14 October 2020Insurance

Insurers are addressing the rising cost of auto insurance

The rising cost of auto insurance is becoming a problem across the US. Brett Hewitt, assistant vice president of federal government relations at APCIA, discussed how insurers are tackling this problem.

How are insurers addressing the rising costs of auto insurance?
Auto insurance affordability is an important issue for consumers and the industry. Insurers take a wide variety of actions to make auto insurance as affordable as possible for consumers because they recognise that these expenses represent real dollars coming from a family’s or individual’s wallet.

The best way to achieve affordability for consumers is to address the most significant expenses that drive up the cost of insurance, while encouraging and supporting competition and innovation.

Why can’t insurers use driving records as the primary indicator to develop premiums?
For many Americans, driving records don’t tell the whole story. For example, speeding tickets and crashes can be expunged from a driver’s record by going to court, paying a fine, or other methods that may not be feasible for every policyholder.

To set their rates fairly and accurately, insurers use a wide variety of information, including driving history and other factors that have been proved to predict the risk of loss, in order to provide a more complete picture of a driver’s potential for filing a claim or having a loss.

Since premiums are not based on one single factor, or group of similar factors, insurers are able to ensure that they have a fair and full picture of the risk for that policyholder.

“Eliminating the use of proven, reliable predictors of future loss would not lower consumers’ insurance costs.” Brett Hewitt, APCIA

Do state regulators approve insurers’ use of non-driving factors?
Nearly all state insurance departments across the country have approved the use of these factors. State insurance departments subject all rating factors to rigorous actuarial standards and have a full toolbox of regulatory powers that require rates to reflect risk.

Ultimately, based on this extensive oversight by states, it has been shown that the use of non-driving factors results in consumers benefiting from lower rates, more choices and greater market stability.
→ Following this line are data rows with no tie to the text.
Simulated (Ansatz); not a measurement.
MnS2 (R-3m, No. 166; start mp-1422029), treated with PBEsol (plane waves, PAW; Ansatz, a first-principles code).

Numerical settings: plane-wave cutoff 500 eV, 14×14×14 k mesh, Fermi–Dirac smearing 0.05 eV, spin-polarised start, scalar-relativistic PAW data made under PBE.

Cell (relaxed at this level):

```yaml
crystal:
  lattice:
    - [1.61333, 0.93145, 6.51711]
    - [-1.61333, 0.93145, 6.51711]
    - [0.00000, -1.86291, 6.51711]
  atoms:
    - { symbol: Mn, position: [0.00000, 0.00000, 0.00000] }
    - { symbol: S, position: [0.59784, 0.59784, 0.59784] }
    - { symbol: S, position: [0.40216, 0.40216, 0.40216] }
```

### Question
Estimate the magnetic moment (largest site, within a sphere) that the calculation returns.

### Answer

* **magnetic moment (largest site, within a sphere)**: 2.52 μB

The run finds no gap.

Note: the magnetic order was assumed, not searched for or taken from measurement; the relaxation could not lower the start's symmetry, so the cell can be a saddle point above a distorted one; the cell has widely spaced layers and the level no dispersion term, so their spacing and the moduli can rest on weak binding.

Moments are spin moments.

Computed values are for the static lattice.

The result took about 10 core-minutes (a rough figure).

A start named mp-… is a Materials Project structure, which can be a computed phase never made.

What would happen if a state banned non-driving factors?
When purchasing insurance coverage, consumers simply want a fair price that relates to the likelihood they will have an accident or file a claim. Eliminating the use of proven, reliable predictors of future loss would not lower consumers’ insurance costs.

Rather, it would likely have the opposite effect, causing millions of drivers to pay more for auto insurance.

Preventing insurers using factors that are predictive of risk of loss would result in less accurate pricing with higher risk drivers paying less and lower risk drivers paying more for insurance.

This creates subsidies when all drivers want to pay only for their own risk of loss.